That said, Duterte's rhetoric on this matter has been as erratic as it has been bombastic — you can apply that to much of his policy dicta. At one point on the campaign trail, he said that he would ride a jet ski to the disputed Spratly Islands and plant the Philippine flag there.
At other times, though, he has said that if the Chinese leave his waters alone, then he can work with that.
"He could start a war with China. He's very inconsistent in what he says," one Manila resident, Joyce Asilo, told The New York Times last month.
So this is going to be a wild one, people.
A little bit about this guy
(Duterte during election campaigning for the May 2016 national elections in Malabon, Philippines, on April 27.Erik De Castro/Reuters)
Duterte was the mayor of the Philippine city of Davao for six terms. In that time, he came to be known for his bombastic, off-the-cuff, and sometimes violent rhetoric. As a candidate, he often used that rhetoric to frame how he would rid the Philippines of violence, drugs, gangs, and corruption — that's what won him the presidency.
"Just because you're a journalist you are not exempted from assassination, if you're a son of a b----," he said at a press conference earlier this month.
When it comes to the South China Sea lately, Duterte has exhibited another Trump-like quality. He says that he's ready to talk to China if the US — the main ally to smaller countries countering China's dominance in the region, including Brunei, Vietnam, Malaysia, and Taiwan — does not support his country the way he thinks it should. From now on, all negotiations will consider the Philippines first.

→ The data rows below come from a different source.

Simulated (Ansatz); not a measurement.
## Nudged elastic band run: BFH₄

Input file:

"We have this pact with the West, but I want everybody to know that we will be charting a course of our own," he said, according to a Reuters report. "It will not be dependent on America. And it will be a line that is not intended to please anybody but the Filipino interest."
He later point-blank asked the US ambassador to the Philippines, Philip Goldberg, "Are you with us?"
Goldberg said that the US would back the Philippines only in the event of a Chinese attack.
That didn't seem to be the response Duterte was looking for, as he later said that he would send a representative to China to talk.
"Can you [the US] match the offer? Because if you cannot match the offer, I will accept the goodwill of China," he said, according to Reuters.
That said, China isn't in the mood for "offers" right now.
Duterte's ascension to power is happening at a delicate time in the relationship between the two countries.
The outgoing president of the Philippines filed an arbitration under the UN Convention on the Law of the Sea (UNCLOS) over China's actions in the waters. Duterte said that he would wait to see what the UN says before he decides what to do, but either way China is upset about that, to say the least.
"The three 'NOs' are: the Philippine action has no basis on international law, the international arbitration tribunal has no jurisdiction over the case, and the tribunal has no legitimacy, explained Zhou Jian, a representative for boundary and ocean affairs of the Chinese Foreign Ministry.
"China's stance on the South China Sea issue has won many countries' support. However, some nations for their own interests called China 'despising international law' or 'fearing to lose.'
"In response to such slander, Zhou said it is the Philippines that initiated the arbitration against international law."
Yes, people. Slander. Again, this should indicate that China is not in a negotiating mood.
A little about this water — and why everyone wants it
(South China Sea, y'all.US Navy)
The South China Sea will undoubtedly be the battleground of the future.
The aforementioned territorial claims from Vietnam, Malaysia, Brunei, the Philippines, Taiwan, and China make the South China Sea one of the most disputed places on the planet.
These waters have proven oil reserves of 7 billion barrels, and an estimated 900 trillion cubic feet of natural gas, according toRobert D. Kaplan, an author and the chief geopolitical analyst for Stratfor.
(A map that depicts China's claim of ownership in the South China Sea.CSIS/David Choi/Business Insider)
And if Chinese calculations are correct, then the South China Sea will ultimately yield 130 billion barrels of oil, which is second only to Saudi Arabia, making the South China Sea "the second Persian Gulf."
China, by far, has helped itself to the largest slice of cake in the South China Sea, staking out it's claim with its Nine Dash Line.
All the while, Chinese President Xi Jinping has steadily consolidated the world's largest military coupled with roughly $356 billion in military spending power.
In short, China is dominating the maritime heart of Southeast Asia.
Enter the Philippines, stage left.
The Philippines is formally arguing China's Nine Dash Line, and an international-court ruling is expected in the coming weeks.
And while the consensus among experts is that The Hague's ruling will go largely against Beijing, the South China Sea remains in a dangerous limbo.